The April 13 installment of the event featured one local and one international writer — Prof. Raul Palma, creative writing, Ithaca College, and Prof. Valzhyna Mort, literatures in English, a renowned Belarusian poet. The second of four events took place April 13, jointly sponsored by the Ithaca City of Asylum, Global Cornell and the Cornell migrations Initiative

According to organizer David Guaspari, vice chair of the ICOA’s board of directors, the event series offers short, interesting ways to engage with writers and community members who may be burnt out by a difficult year. It incorporated a range of writers from many backgrounds.

“Since Ithaca is full of interesting writers who have come from all over the world for all sorts of reasons, it was natural,” Guaspari wrote in an email to The Sun. 

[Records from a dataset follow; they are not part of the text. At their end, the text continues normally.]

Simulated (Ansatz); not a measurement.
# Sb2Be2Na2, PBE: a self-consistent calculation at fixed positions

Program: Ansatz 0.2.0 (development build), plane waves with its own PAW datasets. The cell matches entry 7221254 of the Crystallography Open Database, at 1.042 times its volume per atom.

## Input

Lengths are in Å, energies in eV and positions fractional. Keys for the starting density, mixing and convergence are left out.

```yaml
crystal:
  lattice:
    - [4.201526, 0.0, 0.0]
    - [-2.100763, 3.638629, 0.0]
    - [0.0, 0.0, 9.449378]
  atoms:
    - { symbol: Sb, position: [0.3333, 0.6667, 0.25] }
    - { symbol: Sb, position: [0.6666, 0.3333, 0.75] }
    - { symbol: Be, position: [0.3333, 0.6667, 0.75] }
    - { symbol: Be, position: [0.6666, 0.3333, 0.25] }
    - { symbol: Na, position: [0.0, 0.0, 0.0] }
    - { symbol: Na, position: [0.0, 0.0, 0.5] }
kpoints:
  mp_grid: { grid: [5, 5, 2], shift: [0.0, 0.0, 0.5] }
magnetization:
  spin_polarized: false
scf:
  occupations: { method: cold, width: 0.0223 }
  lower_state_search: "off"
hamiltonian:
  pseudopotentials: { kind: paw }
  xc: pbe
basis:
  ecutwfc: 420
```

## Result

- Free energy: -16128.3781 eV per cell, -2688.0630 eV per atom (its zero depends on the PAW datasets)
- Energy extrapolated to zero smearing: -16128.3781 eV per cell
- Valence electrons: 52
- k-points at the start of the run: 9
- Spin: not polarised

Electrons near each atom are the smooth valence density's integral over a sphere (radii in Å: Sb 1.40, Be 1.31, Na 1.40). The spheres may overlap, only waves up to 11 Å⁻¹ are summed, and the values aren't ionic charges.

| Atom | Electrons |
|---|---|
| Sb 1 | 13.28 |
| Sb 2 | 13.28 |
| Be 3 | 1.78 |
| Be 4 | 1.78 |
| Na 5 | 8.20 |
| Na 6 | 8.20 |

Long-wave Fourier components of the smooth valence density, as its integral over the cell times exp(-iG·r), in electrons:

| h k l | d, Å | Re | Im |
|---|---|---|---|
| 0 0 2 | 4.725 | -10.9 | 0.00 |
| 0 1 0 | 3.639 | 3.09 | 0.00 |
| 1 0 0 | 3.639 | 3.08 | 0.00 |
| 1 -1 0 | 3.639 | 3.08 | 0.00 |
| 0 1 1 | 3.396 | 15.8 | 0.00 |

Palma writes short stories and novels inspired by his Cuban-American heritage and the culture of Miami. The first chapter of his novel “Manteca” received an honorable mention in Best “American Short Stories.” As assistant professor of writing at Ithaca College, he serves as the faculty advisor to “Stillwater Magazine.”

At the event, he shared an excerpt from his novel “A Haunting in Hialeah Gardens,” which follows a man battling debt in postcolonial America.

“I can’t wait to read more of this novel. I saw, heard, and felt Miami — a place I’ve never been,” Kate Blackwood, ICOA’s board secretary, told the Sun after the event.

Mort, the second presenter, is a poet and translator born in Minsk, Belarus. She has authored the poetry collections “Factory of Tears,” “Collected Body,” “Music for the Dead” and “Resurrected.” At the event, she shared an excerpt of her poetry detailing the struggles of her family in postwar Belarus. 

“What stuck in my mind on hearing this was the surreal story of a child unaware that someone had been living in the spare bedroom for years,” Guaspari said.  “It has elements of both a horror story and a comedy.”

Both works illustrated places with violent histories and explored the impact of that violence on familial legacy while centering characters who experienced a great degree of social isolation.

Both Guaspari and Blackwood advised young writers to read widely and write extensively in order to develop their craft, as well as to get involved with writing communities such as the ICOA. 

“Finish things. Expect lots of rejection,” Guaspari added. “What you can hope to get out of a writing class is some collection of principles you can use to be a good reader and editor and critic of yourself.”